This web page provides a comprehensive set of helper functions for Catia V5, including functions to get point coordinates, normalize vectors, get plane equations and vectors, and determine the distance between two points.

Other functions allow you to determine whether two points are on the same side of a plane, get the vector of a line, and find the BrepName from a Catia Selection.

Additionally, you can use this web page to determine whether two lines are skew, intersecting or parallel, and to calculate the distance between two skew lines.

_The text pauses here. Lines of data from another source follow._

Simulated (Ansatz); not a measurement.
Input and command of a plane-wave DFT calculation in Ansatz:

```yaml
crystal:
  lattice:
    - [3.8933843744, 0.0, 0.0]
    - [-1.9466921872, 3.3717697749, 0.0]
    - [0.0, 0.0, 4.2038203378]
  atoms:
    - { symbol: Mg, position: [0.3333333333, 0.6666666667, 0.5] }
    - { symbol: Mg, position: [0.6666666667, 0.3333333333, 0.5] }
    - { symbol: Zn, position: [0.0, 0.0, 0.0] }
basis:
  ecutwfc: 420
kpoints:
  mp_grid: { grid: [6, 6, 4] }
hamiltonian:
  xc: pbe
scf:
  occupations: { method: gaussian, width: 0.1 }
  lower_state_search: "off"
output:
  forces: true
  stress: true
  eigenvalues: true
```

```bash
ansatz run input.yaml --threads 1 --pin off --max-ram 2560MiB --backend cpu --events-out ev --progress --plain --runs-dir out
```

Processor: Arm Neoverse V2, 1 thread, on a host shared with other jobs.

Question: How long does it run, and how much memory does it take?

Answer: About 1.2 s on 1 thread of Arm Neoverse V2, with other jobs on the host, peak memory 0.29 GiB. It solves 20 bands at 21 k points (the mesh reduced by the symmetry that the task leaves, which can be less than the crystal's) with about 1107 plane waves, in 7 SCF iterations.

You can also calculate the DOT and CROSS products of two vectors, and obtain the inverse and determinant of an N x N matrix, as well as the Adjoint and Minor matrices.

For designers looking to work with curves, the page includes functions to approximate a curve using Cubic or Quadratic Bezier, and to sort vectors.

Other functions allow you to get the direction vector of a line, the normal vector of a plane containing two lines, and the distance between two lines.

The functions are designed to streamline your workflow and increase your productivity, allowing you to take your Catia V5 designs to the next level.

Read further to learn more and revolutionize your Catia V5 experience.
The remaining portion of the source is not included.